View Full Version : [ubuntu] find (multiple extensions)... rm! not working now...
talz13
December 26th, 2011, 03:59 AM
I have an entry in my crontab to delete superfluous files from my unwatched videos directory. Originally it was just used to remove "*.nfo" files, but now I have additional file extensions that I want to delete. The new entry is
find /home/shares/video/unwatched/ -iname "*.jpg" -o -iname "*.tbn" -o -iname "*.nfo-orig" -exec rm -rf {} \; I started out by surrounding the -iname parameters with parentheses like this \( ... \) but got errors, so I removed the parentheses. I've run the find part of the command from the shell, and it returns everything I want to delete, but the -exec rm is not deleting the files.
I'm confused!
bodhi.zazen
December 26th, 2011, 05:53 AM
You have to either use xargs or quote the {}
xargs
find <your optios> -print0 | xargs -0 /bin/rm -f
But that will fail if you have spaces in the file names.
quote the {}
find /home/shares/video/unwatched/ -iname "*.jpg" -o -iname "*.tbn" -o -iname "*.nfo-orig" -exec rm -rf '{}' \;
talz13
December 26th, 2011, 05:18 PM
You have to either use xargs or quote the {}
xargs
find <your optios> -print0 | xargs -0 /bin/rm -f
But that will fail if you have spaces in the file names.
quote the {}
find /home/shares/video/unwatched/ -iname "*.jpg" -o -iname "*.tbn" -o -iname "*.nfo-orig" -exec rm -rf '{}' \;
I tried adding the single quotes around the {}, but it still wasn't deleting the files. Strange!
bodhi.zazen
December 26th, 2011, 06:41 PM
I see it is because you may only pass one set of results to a command, so write a script to loop through those one at a time.
sisco311
December 26th, 2011, 07:07 PM
Hmmm, your command will only delete the *.nfo-orig files. ;)
You probably want to delete the .jpg and .tbn files as well. Right?
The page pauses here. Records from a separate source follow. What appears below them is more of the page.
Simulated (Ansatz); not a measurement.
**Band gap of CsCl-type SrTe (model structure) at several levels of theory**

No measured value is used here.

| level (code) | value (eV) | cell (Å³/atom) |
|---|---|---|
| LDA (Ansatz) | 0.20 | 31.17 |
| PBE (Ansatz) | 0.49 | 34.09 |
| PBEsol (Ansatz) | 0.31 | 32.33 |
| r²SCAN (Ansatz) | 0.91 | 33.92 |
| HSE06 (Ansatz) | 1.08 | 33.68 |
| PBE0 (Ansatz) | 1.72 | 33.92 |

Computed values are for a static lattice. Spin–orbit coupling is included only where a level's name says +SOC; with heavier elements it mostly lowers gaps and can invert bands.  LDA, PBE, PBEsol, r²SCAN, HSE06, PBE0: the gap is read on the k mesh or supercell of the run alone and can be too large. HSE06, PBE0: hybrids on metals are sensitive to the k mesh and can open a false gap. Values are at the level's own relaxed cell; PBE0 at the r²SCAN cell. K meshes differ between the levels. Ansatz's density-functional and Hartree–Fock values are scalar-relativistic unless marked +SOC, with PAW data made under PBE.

find ./path \( -iname \*.jpg -o -iname \*.tbn -o -iname \*.nfo-orig \) -exec rm -i {} +
In this context, {} has no special meaning, so you don't have to quote it.
The -exec command {} + variant will run the command on a set of files instead of invoking the command for each file.
GNU find also has a -delete option.
... -print0 | xargs -0 ... should also do the trick and it should work with any filename.
For more info check out BashFAQ 075 (link in my signature).